It was getting late, and I thought I'd take a couple of minutes to play through a few commands of "Sigmund's Quest", just to get an idea of what it was like. So I did that, and, quite unexpectedly, reached the end. I don't mean that it gripped me for longer than I intended. I mean that it finished within the time I'd allotted for a preview.
It's really fantastically short. At least the colours were pretty.
I understand, a game with graphics and a fresh new user interface takes up considerably more time to put together than a game built with the existing IF-writing tools. Time spent on developing the interface is time not spent on developing the story. Which in my opinion means "start earlier or enter next year instead". The game, as it stands now, is incomplete: what we have been given is barely the first chapter; it might more appropriately be called the prologue. While we do end at a natural break, it is with the sense that we have only just begun with some set-up, and the story itself has yet to actually happen. We never actually got to even begin on the quest promised by the title!

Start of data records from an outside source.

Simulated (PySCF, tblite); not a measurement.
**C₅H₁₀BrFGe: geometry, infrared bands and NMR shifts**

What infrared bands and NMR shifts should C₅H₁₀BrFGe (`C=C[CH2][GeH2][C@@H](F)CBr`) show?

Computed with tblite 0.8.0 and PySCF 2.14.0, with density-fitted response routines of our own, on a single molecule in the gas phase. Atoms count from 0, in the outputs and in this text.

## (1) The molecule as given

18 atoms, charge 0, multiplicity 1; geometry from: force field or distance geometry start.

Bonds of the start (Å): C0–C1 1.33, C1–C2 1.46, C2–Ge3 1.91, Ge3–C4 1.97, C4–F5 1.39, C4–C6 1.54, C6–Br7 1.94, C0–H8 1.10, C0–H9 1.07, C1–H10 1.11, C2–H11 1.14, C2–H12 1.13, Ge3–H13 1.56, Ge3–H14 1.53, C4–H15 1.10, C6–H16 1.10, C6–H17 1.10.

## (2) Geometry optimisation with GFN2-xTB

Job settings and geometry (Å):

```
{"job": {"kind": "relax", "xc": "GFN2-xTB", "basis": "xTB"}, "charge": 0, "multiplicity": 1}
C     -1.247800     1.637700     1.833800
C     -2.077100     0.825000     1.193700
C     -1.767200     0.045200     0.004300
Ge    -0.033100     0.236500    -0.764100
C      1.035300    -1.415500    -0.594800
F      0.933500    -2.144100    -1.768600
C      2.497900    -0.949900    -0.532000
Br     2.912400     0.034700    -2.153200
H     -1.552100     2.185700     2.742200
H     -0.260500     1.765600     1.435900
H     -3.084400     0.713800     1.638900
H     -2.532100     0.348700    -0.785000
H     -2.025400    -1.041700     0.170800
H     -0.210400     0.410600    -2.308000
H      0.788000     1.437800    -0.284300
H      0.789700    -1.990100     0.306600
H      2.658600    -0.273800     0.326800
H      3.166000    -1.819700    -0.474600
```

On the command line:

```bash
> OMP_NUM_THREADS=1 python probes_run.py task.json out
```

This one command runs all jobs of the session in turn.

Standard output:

There's really not enough story for me to comment about anything. For the user interface, I found the need to summon up the diary (the panel where all the story actually happens) at every new screen to be a little annoying, especially as the diary is so neatly tucked away as to be too easily missed.
It's a little more substantial than last year's "The Challenge", at least. It's not just the coffee that the waitress brings you while you read the menu, it's a complimentary bagel as well.